House debates

Wednesday, 23 July 2025

Questions without Notice

Energy

2:29 pm

Photo of Chris BowenChris Bowen (McMahon, Australian Labor Party, Minister for Climate Change and Energy) Share this | Hansard source

I thank my honourable friend for the question, and I enjoyed campaigning with her during the election campaign on multiple occasions. I said before the election that she'd be a wonderful member of parliament, and I say after the election that she's a very welcome member of parliament in this House.

On 3 May the Australian people gave the Albanese government a clear instruction to keep on going with the task of building a better energy system for our country, and that's exactly what we intend to do. I'm pleased that, overnight, we saw new figures showing that the financial year just ended was a record for renewable energy investment, double the financial year before. There were more than four gigawatts of new renewable energy connected. This is actually energy that is up and running and connected to the system today, and that is a good thing.

We're also getting on with the job of delivering our cheaper home batteries policy, which we sought a mandate from the Australian people for. As the Prime Minister said before, we didn't wait for parliament to sit; this came into force on 1 July. I'm happy to give the House an update that today, three weeks after it came into force—an update even from yesterday for the House—11,045 households across Australia have taken advantage of the cheaper home batteries policy, saving on their energy bills and reducing their emissions. This is a policy we designed for the suburbs and regions of Australia. We designed it for those people in the suburbs and regions, and I'm pleased to share with the House where this policy is being taken up the most. It will be of some interest to the House. Which postcode has taken up the cheaper homes batteries policy the most in all of Australia? It's 2570, Camden, in the electorate of Hume—the electorate which is most embracing of the Albanese government's cheaper home batteries policy, showing that we're getting on with the job.

But the member for Brisbane asked us if we're being asked to consider any alternatives, and I'm sorry to say we are. I've been given a copy of the coalition's anti-net-zero bill. I'm not sure if the Leader of the Opposition has seen it, but I have. It came into my possession, and it's going to be moved by the member for New England. We saw the new dream team, the dream couple—the member for New England and the member for Riverina—out there this morning, backing each other in. The member for Riverina said on the Kieran Gilbert show, 'We're virile, and we're out there.' That's the member for New England and the member for Riverina. Now, this is not his Tinder profile; this is his dream ticket. He's not looking to swipe right; he's looking to swipe out the member for Maranoa. That's what he's trying to do.

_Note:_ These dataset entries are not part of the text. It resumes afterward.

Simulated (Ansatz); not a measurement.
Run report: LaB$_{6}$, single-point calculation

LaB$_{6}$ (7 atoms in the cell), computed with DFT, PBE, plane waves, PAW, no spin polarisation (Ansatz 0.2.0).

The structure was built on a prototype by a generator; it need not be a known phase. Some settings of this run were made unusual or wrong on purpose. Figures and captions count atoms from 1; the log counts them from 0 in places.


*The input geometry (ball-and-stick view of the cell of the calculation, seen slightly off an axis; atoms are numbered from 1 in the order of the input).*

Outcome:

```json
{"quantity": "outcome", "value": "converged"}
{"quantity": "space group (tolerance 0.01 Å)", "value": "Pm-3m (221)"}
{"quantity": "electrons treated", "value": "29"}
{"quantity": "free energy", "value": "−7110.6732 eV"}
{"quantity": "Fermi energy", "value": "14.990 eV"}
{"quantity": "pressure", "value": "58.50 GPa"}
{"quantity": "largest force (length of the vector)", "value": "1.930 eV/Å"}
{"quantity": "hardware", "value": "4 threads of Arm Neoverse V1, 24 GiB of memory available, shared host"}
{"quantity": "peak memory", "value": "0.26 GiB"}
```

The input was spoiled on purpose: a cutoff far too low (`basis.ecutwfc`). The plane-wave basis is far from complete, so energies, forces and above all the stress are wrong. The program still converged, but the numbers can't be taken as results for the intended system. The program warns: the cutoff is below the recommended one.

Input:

They're trying to betray the member for Maranoa, but what they're really doing is betraying people in rural and regional Australia, because people in rural and regional Australia are the people who pay the price for drought and floods, which will be more common and more severe under climate change. Those people in rural and regional Australia have the most to gain out of the jobs and investment created by net zero. That's what the Albanese government gets; that's what those who would betray rural and regional Australia do not understand. (Time expired)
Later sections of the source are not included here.